On Thursday, 20 July 2017 at 10:15:26 UTC, Kagamin wrote:
On Wednesday, 19 July 2017 at 20:59:03 UTC, Atila Neves wrote:
Not necessarily - the reference counted smart pointer doesn't
have to be `shared` itself to have a `shared` payload.
Yes, but it can be done either way. It's actually what Jack is
trying to do: make stdout shared and reference counted:
https://issues.dlang.org/show_bug.cgi?id=15768#c7
I'm not even entirely sure what the advantage of it being
`shared` would be, or even what that would really mean.
It will be thread safe and its lifetime will be automatically
managed.
You've definitely made me wonder about complicated cases, but
I'd argue that they'd be rare. Destructors are (bar manually
calling them) run in one thread. I'm having trouble imagining
a situation where two threads have references to a `shared`
object/value that is going to be destroyed deterministically.

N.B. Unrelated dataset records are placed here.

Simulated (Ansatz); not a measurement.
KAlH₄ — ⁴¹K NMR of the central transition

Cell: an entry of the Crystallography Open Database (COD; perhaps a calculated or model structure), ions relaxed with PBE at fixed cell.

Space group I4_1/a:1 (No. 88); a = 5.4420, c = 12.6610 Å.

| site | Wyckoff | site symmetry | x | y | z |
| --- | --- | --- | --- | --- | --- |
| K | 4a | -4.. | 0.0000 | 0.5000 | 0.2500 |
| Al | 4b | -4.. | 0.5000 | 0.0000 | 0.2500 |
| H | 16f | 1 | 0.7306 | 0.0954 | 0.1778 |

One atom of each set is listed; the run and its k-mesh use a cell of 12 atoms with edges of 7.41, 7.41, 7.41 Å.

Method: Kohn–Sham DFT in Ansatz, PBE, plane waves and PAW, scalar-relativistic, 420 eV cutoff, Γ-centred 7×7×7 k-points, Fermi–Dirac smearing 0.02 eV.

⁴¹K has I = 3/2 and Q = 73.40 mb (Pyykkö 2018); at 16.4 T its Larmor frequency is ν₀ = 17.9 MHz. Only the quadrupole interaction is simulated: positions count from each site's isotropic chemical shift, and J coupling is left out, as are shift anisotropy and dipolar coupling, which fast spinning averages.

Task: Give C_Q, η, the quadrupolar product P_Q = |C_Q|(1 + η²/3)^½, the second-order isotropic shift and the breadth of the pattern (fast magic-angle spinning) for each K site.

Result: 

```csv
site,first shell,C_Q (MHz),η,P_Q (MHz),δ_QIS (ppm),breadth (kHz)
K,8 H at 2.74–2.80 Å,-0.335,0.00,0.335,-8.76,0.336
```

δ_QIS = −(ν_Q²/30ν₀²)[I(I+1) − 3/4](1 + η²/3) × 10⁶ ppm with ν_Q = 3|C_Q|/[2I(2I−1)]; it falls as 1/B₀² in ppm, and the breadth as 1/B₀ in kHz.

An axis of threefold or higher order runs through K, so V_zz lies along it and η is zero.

A mutex, a file, a socket, any shareable resource. Though I
agree that reference counting of shared resources should be
optimized by thread local counters.
Mutexes and sockets are classes, so not destroyed
deterministically.
Anything that is `shared` is likely to be a reference (pointer,
class...), or a global. Either way the compiler-generated
destructor call isn't going to exist, which means it's probably
ok to cast away shared when the compiler inserts the automatic
call to a destructor at the end of scope.